# How do these “neural network style transfer” tools work?

Hello! Last week I posted about magical machine learning art tools.

This got me to thinking – what would other cool machine learning art

tools look like? For example! Sometimes I make drawings, like a drawing

of a cat. What if machine learning could automatically transform my

drawing into a similar-but-better cat drawing? That would be fun!

I started telling this idea to my partner, and he was like “julia, that

sounds like you just read some hacker news headlines about generative

neural networks and made this up”. Which was essentially correct!

So I wanted to spend a little bit of time understanding how these

machine learning art tools actually work, by understanding the math

they’re based on (instead of some vague intuitive idea). I’m going to

start

with A Neural Algorithm of Artistic Style

because it’s a short paper and it’s written in a pretty understandable

way.

This paper is the work that powers the system

deepart.io. The people who made that website are

the authors of the paper. Here’s what they advertise on their

homepage:

This is pretty different from what I want to do but let’s learn how it

works anyway.

### “style” and “content”

The core idea of this paper is that you can split an image into “style”

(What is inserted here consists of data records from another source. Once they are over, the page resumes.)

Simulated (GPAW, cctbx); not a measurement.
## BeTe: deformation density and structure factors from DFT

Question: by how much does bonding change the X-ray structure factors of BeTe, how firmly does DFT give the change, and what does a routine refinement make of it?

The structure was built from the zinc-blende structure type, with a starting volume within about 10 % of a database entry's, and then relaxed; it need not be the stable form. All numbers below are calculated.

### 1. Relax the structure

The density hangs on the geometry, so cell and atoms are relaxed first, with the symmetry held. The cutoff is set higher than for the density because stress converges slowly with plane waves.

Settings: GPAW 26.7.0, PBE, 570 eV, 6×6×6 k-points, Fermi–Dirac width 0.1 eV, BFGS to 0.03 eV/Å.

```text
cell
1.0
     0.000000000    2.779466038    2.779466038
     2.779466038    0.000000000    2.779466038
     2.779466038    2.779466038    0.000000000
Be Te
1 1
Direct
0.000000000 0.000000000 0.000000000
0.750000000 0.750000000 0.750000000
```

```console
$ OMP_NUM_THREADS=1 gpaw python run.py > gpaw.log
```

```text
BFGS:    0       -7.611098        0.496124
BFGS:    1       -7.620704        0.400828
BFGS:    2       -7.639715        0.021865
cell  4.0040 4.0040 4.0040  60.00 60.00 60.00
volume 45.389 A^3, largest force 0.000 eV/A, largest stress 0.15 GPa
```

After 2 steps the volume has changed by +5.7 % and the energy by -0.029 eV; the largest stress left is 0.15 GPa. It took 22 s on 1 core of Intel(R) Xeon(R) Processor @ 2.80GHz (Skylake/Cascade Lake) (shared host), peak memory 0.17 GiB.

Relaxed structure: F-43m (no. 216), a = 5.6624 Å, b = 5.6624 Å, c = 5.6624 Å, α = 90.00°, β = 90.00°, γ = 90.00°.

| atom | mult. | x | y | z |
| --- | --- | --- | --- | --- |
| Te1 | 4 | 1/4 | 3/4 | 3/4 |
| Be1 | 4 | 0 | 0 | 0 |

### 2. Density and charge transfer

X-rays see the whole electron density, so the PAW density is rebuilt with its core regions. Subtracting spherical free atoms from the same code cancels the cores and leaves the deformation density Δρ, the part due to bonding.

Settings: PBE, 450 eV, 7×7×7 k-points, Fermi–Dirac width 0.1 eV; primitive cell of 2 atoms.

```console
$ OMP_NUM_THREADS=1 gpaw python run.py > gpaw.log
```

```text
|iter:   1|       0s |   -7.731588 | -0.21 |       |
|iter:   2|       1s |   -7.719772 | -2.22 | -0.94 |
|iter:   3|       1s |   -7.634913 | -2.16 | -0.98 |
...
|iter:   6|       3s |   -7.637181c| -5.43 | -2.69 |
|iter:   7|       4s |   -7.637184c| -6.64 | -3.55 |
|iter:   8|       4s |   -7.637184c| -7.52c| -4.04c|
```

(as in, “like the starry night painting”) and “content” (“it’s a picture

of some houses on a river”). So, just like you can tell a humain painter “paint

me my house, but kind in the style of the teletubbies show”, you can

tell this algorithm “paint this thing in the style of this other thing”.

This is pretty vague though! Neural networks stuff is all math, so what

is the mathematical definition of “style”? That’s what the paper

attempts to define, and what we’ll explain a little bit here.

### an object recognition network

These neural network art things tend to involve one specific neural

network. The neural network used in this “style transfer” tool is the

one described in this paper, by the

VGG group at Oxford.

The purpose of this network was not to generate art stuff at all! This

network’s job is to do image recognition (“that’s a cat! that’s a house!”).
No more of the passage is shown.